Activist Monica Cannon-Grant and husband plead not guilty to federal fraud charges

The couple was arraigned Tuesday in federal court.

Monica Cannon-Grant leaves federal court in Boston on March 15. John Tlumacki/Globe Staff
Monica Cannon-Grant

In federal court on Tuesday, activist Monica Cannon-Grant and her husband, Clark Grant, founders of the nonprofit Violence In Boston, both pleaded not guilty to charges alleging they defrauded donors of the organization for personal gain.

Cannon-Grant, 41, and Grant, 38, are also accused of defrauding the government of about $100,000 in unemployment benefits and lying to a mortgage lender — allegations among the 18 counts outlined in an indictment released earlier this month.

The couple appeared at the same virtual arraignment hearing, although each of them were on separate video calls.

Each waived their right to a reading of the lengthy indictment, in which prosecutors allege the couple spent financial donations to the nonprofit on themselves.


Taking in cash from privately and publicly funded grants, the two allegedly bankrolled personal expenses such as hotel reservations, restaurant meals, food deliveries, and travel, authorities allege.

Both were charged with two counts of wire fraud conspiracy, one count of conspiracy, 13 counts of wire fraud, and one count of making false statements to a mortgage lending business. Cannon-Grant was also charged with one count of mail fraud.

Cannon-Grant was arrested on March 15. Grant was initially arrested in October on the unemployment and mortgage fraud charges.

In court Tuesday, Assistant U.S. Attorney Adam Deitch sought to have the matter designated as a “complex case” to allow the government to produce discovery — which he described as a “massive amount” — on an alternative schedule.

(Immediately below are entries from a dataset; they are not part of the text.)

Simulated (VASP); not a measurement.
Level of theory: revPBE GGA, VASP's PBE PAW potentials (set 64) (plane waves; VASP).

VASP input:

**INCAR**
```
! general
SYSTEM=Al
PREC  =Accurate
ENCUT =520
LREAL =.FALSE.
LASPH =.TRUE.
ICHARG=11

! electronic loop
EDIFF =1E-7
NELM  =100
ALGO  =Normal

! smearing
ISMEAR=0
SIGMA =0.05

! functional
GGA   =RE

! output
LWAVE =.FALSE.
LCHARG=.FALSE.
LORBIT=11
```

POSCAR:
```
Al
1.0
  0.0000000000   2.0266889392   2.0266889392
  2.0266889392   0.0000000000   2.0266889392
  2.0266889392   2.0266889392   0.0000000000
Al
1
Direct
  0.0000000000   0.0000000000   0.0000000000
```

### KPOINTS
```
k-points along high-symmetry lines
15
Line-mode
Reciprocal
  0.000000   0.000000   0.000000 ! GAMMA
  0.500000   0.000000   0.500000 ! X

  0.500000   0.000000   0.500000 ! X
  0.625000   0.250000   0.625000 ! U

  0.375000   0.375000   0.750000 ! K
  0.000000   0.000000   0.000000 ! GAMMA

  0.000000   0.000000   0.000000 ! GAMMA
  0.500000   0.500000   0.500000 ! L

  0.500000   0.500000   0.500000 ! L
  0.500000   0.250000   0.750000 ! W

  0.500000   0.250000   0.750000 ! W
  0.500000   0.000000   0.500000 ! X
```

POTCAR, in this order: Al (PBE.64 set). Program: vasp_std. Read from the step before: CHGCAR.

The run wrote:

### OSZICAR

Deitch asked prosecutors be granted four weeks to produce the first cache of documents and records.

Respective attorneys for both Cannon-Grant and Grant said they were not yet certain whether they agreed with the “complex” designation.

But neither opposed the four-week discovery period.

“Then perhaps I’d be in a better position to assess the complexity of the discovery in this case,” said Rob Goldstein, Cannon-Grant’s attorney.

Judge Judith Dein set an initial discovery deadline of April 26. The parties will then consult about the schedule moving forward, she said.


During an initial court appearance two weeks ago, Cannon-Grant was released on the conditions that she refrain from applying for any loans, grants, or unemployment benefits, and from working any position — as either an employee or volunteer — that allows her access to an organization’s finances.

On Tuesday, Dein granted a request from prosecutors that Grant, like his wife, also be barred from having access to Violence In Boston’s finances.

The parties are due back in court for a status conference on May 23 at 10 a.m.

Violence In Boston strives to reduce violence and address related trauma while advocating against social injustices, according to its website.

Though established in 2017, the organization — and by extension, Cannon-Grant — has received significant attention since 2020, when the murder of George Floyd by police in Minneapolis bolstered the nation’s racial justice movement.

Material from previous articles was used in this report.